Mmesoma Ejike, the 19-year-old secondary school girl who entangled herself recently in Joint Admissions and Matriculation Board (JAMB) examination forgery, has surely got her share of Andy Warhol’s proverbial 15 minutes of fame. Unfortunately, she got it for the wrongest reason.
How a girl who is manifestly bright, going by both her actual JAMB score and her public delivery, would decide to walk the path she chose remains a big puzzle. She seemingly has the capacity to do well in JAMB and in life without cutting corners. She also has the confidence of her family and her school, from all indications. There is no pointer, too, that she is under any pressure from anywhere to deliver any class of result. So, what drove Mmesoma to the path of forgery? The article in this column last week was titled Lessons Nigeria teaches her children. The focus was not Mmesoma.
According to the Anambra State panel that investigated her, when she was asked what her motive was for forging the JAMB result, her terse answer was “nothing”. That raises a big question about her psychology, which may require further interrogation.
While it may be worthwhile to further explore Mmesoma’s mind and motive, there is little doubt that she has read much about, listened a lot to, seen a lot of, and followed the exploits of politicians in Nigeria in recent times. Indeed, the Nigerian politician must be her idol.
Sadly, she was not well prepared before she launched out to do as politicians do. Were she ready and entrenched like her politician-idols, she certainly will not go through the harrowing experience that has been her lot in the last fortnight. Were she as deft and rugged as her idols, she surely will take the forgery in her stride and move on, perhaps, to even higher heights. Just think about it.
If Mmesoma were to be a politician, first she would keep a straight face and declare her innocence. She did that at the outset, but later buckled, proving her amateurism. As a politician, she would have had many supporters who would contend, loudly, that with an authentic JAMB score of 249, Mmesoma has proved to be bright and capable enough, so what is the hoopla about forging result all about? What, they would ask, is the difference between 249 and 362, anyway? Yes, that’s the way it goes in politics.
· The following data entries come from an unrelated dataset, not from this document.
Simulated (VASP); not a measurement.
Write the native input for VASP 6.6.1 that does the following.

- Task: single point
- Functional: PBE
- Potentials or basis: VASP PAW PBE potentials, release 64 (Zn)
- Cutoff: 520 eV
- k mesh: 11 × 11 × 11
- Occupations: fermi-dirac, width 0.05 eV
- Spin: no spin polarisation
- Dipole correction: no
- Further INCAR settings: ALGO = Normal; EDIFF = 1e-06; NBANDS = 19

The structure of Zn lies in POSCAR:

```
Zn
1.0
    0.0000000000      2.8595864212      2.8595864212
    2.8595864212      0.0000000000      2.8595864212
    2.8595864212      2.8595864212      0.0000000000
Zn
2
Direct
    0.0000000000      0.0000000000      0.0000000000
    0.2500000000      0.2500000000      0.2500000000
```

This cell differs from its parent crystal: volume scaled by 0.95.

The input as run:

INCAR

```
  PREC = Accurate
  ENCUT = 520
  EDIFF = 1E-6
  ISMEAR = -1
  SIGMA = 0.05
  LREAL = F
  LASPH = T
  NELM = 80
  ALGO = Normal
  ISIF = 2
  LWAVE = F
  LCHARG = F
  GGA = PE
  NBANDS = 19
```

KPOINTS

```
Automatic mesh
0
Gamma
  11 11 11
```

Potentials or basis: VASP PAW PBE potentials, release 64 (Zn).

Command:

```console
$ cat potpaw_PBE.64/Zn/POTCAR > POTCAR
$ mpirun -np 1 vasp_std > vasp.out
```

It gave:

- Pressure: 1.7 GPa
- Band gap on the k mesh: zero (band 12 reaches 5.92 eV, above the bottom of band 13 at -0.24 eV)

Were she to be a politician, she would have acolytes who would argue with a straight face that Nigeria is not looking for geniuses but capable people and Mmesoma has already shown by her score of 249 that she is above average, so why is JAMB manifesting a pull-her-down syndrome? For good measure, there would also be researchers and journalists who would promptly excavate reference cases of exam malpractices and forgery in Nigeria and even abroad to show that such things do happen. The pitch would be that Mmesoma should not be crucified for what happens elsewhere; let bygones be bygones.
If Mmesoma were active on the political turf, she would likely have the open and tacit support of sundry professionals, among them professors, who would either defend her forged document or deftly diffuse serious attention to the subject. Some would throw up unrelated issues, seeking through such strategy to divert attention from what ought to be a scandal. She would also have enough religious leaders to pray for her. The religious leaders, so called, would piously remind the country that we have all sinned and fallen short of God’s glory, so let the poor girl be. There would, of course, be enough patriots who would remind everybody that all that the country needed was peace to move forward, not the distraction of investigating a forged result.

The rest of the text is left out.